I got one friggin’ question for Mark McGwire … if performance-enhancing drugs don’t enhance your performance, bat rack, then why are they called ‘performance-enhancing drugs’?
I’d say the guy is smokin’ crack, but crack probably doesn’t have an any effect on him.
Whoever or whatever is controlling Big Mac — perhaps aliens, or maybe a wizard or Barry Bonds — has convinced him that he, Mark McGwire, is the only human on the planet that is immune to the effects of anabolic steroids. His physiology is different than the rest of us. He is a species of one.

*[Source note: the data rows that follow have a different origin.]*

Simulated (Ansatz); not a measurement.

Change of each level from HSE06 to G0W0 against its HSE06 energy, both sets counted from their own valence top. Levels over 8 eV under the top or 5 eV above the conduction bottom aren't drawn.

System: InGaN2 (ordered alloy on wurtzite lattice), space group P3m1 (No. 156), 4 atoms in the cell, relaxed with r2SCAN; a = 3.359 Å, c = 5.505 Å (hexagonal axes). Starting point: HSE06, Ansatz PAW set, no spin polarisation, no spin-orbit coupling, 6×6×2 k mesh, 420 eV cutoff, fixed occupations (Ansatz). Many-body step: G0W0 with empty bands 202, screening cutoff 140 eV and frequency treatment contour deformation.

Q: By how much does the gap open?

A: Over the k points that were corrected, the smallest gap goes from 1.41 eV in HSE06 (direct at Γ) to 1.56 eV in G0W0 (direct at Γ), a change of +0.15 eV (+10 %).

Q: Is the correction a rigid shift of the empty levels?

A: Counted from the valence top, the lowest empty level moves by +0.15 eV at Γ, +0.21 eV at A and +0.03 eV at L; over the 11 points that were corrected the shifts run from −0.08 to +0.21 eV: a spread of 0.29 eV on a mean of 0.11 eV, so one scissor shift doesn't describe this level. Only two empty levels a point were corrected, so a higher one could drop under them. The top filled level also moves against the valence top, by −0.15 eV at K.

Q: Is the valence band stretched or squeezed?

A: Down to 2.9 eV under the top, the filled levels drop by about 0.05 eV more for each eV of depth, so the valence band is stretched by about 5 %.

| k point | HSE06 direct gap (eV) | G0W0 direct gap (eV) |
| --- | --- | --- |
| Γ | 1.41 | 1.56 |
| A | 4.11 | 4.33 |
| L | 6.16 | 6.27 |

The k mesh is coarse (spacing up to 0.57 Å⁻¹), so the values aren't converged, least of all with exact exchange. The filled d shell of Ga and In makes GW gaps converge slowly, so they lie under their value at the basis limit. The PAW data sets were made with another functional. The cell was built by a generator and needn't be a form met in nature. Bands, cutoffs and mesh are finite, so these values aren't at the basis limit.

Apparently this major piece of beefcake doesn’t think steroids had one iota of influence on his home run production; says the good Lord gave him the strength to be a home run hitter. Too friggin’ bad he didn’t give him enough strength to tell the truth. I’ll tell you what, pallie … you wanna see an enhanced performance? Watch the Costas interview. McGwire could get a guest shot on Inside the Actor’s Studio based on that. He’s got the quivering lip. He’s got the cracking voice. For a minute there I thought I was watching Vivien Leigh in Gone With the Wind. Criminy. Get me a tissue, Tito.
So I guess, according to the special sauce inside Big Mac’s head, the Olympic Committee ought to rescind their ban on performance-enhancing drugs. Right?
Lemme get this straight. A-Rod juiced because he had the burden of carrying around a $252 million contract on his shoulders???? Awwww, poor widdle baby. I’ll tell you what this pin cushion needed: a large, economy-size dose of Vito Corleone slapping him in the face and telling him to man-up.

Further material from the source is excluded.